Rant vs. Rave: Walking Around Campus

A Texan editor-in-chief meanders through campus and strikes the ire of a Queens-born editor who just wants to get to class on time.

Liam’s Rave

In some sense, it comes as no surprise that Amherst students tend to be fast walkers. After all, what got us here other than our ability to strive forward, rushing fearlessly toward whatever sits on the horizon? Hustle culture can be shockingly literal.

But it can also be disruptive. Especially if you’re standing on the First Year Quad enjoying the first true day of a spring — balmy, sunny, a cool breeze  — and gazing listlessly at the distant Holyoke Range, reflecting on all the beauty the natural world has to offer. Then, suddenly, the clock strikes 11:20, and like the world’s most frantic flash mob, a flood of students envelopes you, perhaps casting a snide head-shake as they pass: Almost all are moving at the speed of a neighborhood Honda — or the typical Queens resident — and you’re slowing them down.
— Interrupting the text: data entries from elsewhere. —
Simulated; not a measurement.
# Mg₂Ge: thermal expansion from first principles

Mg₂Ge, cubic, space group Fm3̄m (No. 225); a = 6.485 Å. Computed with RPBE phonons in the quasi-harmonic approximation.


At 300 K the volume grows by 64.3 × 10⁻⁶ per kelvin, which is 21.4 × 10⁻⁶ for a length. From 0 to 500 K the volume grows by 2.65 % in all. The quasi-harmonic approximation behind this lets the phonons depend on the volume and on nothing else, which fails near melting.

If you’re a part of this mob, I have a modest request: Take a minute. Appreciate your surroundings. Commit the outline of the mountains to memory, preserve a picture of a rose blossom. Walk, don’t run (or speed-walk), to your next class.

Yasmin’s Rant

We have a problem on campus. It’s spatial awareness. Too often I am stuck in Val behind a group of people ambling, directionless, while I wait behind them, plate-in-hand, desperately wishing that they would hear me saying “excuse me.” Other times, I am forced to awkwardly overtake a fellow pedestrian looking at their phone or listening to music, looking dazed.

I recognize that I likely have a bias toward fast walking thanks to my New York City upbringing, which is a stark contrast to Liam’s Austin, Texas roots. Although I tend to partake in the 11:20 mobs that Liam describes, I am also a fan of slowing down. When I do that, however, I make sure to make space for those who are less blessed with free time.

I would like to make the case for being aware of your surroundings, and understanding that although you may be happy on your leisurely stroll or talking to several of your friends on a narrow path, there may be other people who are deathly late to something struggling to get past you. Make some room, and let them pass. I’m all for taking time to enjoy life and meander, just as long as it’s not getting in the way of other people.